She had a visit from Oliver Tambo prior to that, informing her that one of the ANC’s top leaders was going to arrive. Two days later, following Tambo’s departure, Ginwala received a call, informing her that the leader had landed.
“People are here, and they are ANC people and they haven’t heard anything from you,” someone told her over the phone.
She responded by asking if they knew her. Activist Joe Matthews then took the line, asking her to organise them clearance, and she did. The next part of the story leaves Ginwala in stitches.
“My doorbell then rings, and there was Joe Matthews, and this very tall man – in a Basotho hat, safari khaki suit and mosquito boots in a hot Dar es Salaam.
“My reaction was instinctive. I said: ‘I have got to hide you’.”
Ginwala had just met and spoken to late President Nelson Mandela, who at the time had gone underground. She says he never let her forget that moment – even during their time shared in parliament.
“He said… ‘You see how she greets her leaders?’,” she says, chuckling profusely.
It is not often that South Africans are used to seeing Ginwala laugh – many remember her as a firm yet dignified woman, draped in traditional wear, sitting in the chair while being responsible for being fair in the way she controlled the House – and she commands respect still.
An 83-year-old Ginwala meets us in Illovo, near Sandton, north of Johannesburg – at a place that is by no means upmarket. We speak at tables situated outside a garage, as the traffic whizzes by.
“Life politicised us, people of my generation were all interested in politics – you had no choice. You wanted to go to a playground – you couldn’t. You wanted to go to the bioscope – you couldn’t – it was Whites Only. People of your generation have no idea how restricted life was.”
She recalls attending mass uprisings in the 1940s and 50s, because “as kids, everything was exciting”.
“ I was born in Johannesburg – we lived in Kempton Park and then in Roodepoort – during the war years, my parents went to India and I did some schooling in India.”

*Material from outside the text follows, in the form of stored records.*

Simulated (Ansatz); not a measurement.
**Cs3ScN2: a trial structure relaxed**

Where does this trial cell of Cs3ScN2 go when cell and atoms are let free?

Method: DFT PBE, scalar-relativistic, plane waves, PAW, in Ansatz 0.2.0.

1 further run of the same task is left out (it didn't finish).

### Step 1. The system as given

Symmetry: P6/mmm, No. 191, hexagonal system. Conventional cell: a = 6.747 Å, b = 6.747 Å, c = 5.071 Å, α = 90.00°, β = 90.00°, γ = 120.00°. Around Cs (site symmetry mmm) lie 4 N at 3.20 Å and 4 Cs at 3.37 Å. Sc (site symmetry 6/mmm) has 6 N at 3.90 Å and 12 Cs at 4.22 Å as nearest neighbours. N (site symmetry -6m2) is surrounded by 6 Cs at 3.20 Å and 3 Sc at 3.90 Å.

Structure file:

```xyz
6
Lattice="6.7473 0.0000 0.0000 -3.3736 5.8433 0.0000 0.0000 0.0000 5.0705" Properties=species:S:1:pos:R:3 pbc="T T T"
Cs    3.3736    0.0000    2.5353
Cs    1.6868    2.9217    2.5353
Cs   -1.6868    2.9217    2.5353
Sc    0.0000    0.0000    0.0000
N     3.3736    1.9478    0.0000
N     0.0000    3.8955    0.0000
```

From there she was sent to Britain to finish her schooling and tertiary education. Since then, Ginwala has earned a list of academic qualifications. It was a conversation about closed borders after returning to South Africa that led Ginwala, to set up external missions.
During the conversation among friends, she recalls being of the opinion that Tanganyika (what Tanzania had previously been called) would be a better chance for people to leave the country. She was approached by Walter Sisulu who explained to her that the ANC would be banned soon and he wanted her to come on board.
“I thought God why did I open my mouth. I was sitting there thinking, what am I exactly supposed to do to set up this mission? You know I had no idea,” she laughs.
“So with the enthusiasm of youth – and never thinking about what it involved – I said sure what do you want me to do?”
The rest as they say is history and Ginwala would become the person who helped move those in exile out of South Africa, including Oliver Tambo, through Tanganyika, to London and eventually the UN. She speaks of a box that she still has in her possession after all these years. It contained various photographs of those she needed to obtain travel documents for.
Ginwala says she had to develop a self defence mechanism, requiring her to close her mind, after people went back and were arrested. Using the pen as her sword, Ginwala wrote to survive, during her journalism career and also set up a magazine called Spear Head in Dar es Salaam – which spoke of liberation all over Africa. The work done by millions of people overseas to liberate South Africa wasn’t something that many people knew back home, she adds.
“We had millions of people – free Mandela concerts, the song We Ain’t Going to Go to Sun City No More – people at home didn’t have conception of what was going on abroad.”
On February 2 1990, former President FW De Klerk made his speech that Mandela was going to be freed from prison after 27 years.
“The world was crying you see, and De Klerk knew that there was no way. The only credit I would give De Klerk was that he was forced into recognising the fact that unless they spoke to the ANC, there was no hope. That much credit I give him. Remember he never accepted the Constitution, though he talks about it. De Klerk had no alternative but to accept – and he had the courage to. But he still believed that we didn’t have to get what we have now.”
She once invited PW Botha to parliament for the State of the Nation Address.
“Remember it was PW Botha who started the negotiations, and I felt very bad that he wasn’t recognised – I tried to invite him to parliament for the State of the Nation Address.
“Then I asked Madiba to phone him, and ask him to come.
“So, Madiba did.”
Madiba called Botha and went back to Ginwala with the news.
“Madiba said: ‘You know the first question he (Botha) asked me? He said: ‘What does the speaker say?’ So I said I am glad he recognised me.”
Botha however, could not accept the Constitution and never attended. She also recalls Botha being the first person to meet Madiba.
“I asked Madiba what did you feel when you were going to see him? So he said: ‘I was determined, I was not going to let him treat me like the National Party had treated others’.
“So I said what happened? He said: ‘I walked in and he was sitting on his sofa, and he stood up and he came towards me. And then he held out his hand’. And then Madiba said: ‘He then poured me a cup of tea.’ I asked, ‘did you drink it?’
“You know there are funny sides to life.”
And Ginwala sets off in chuckling once more.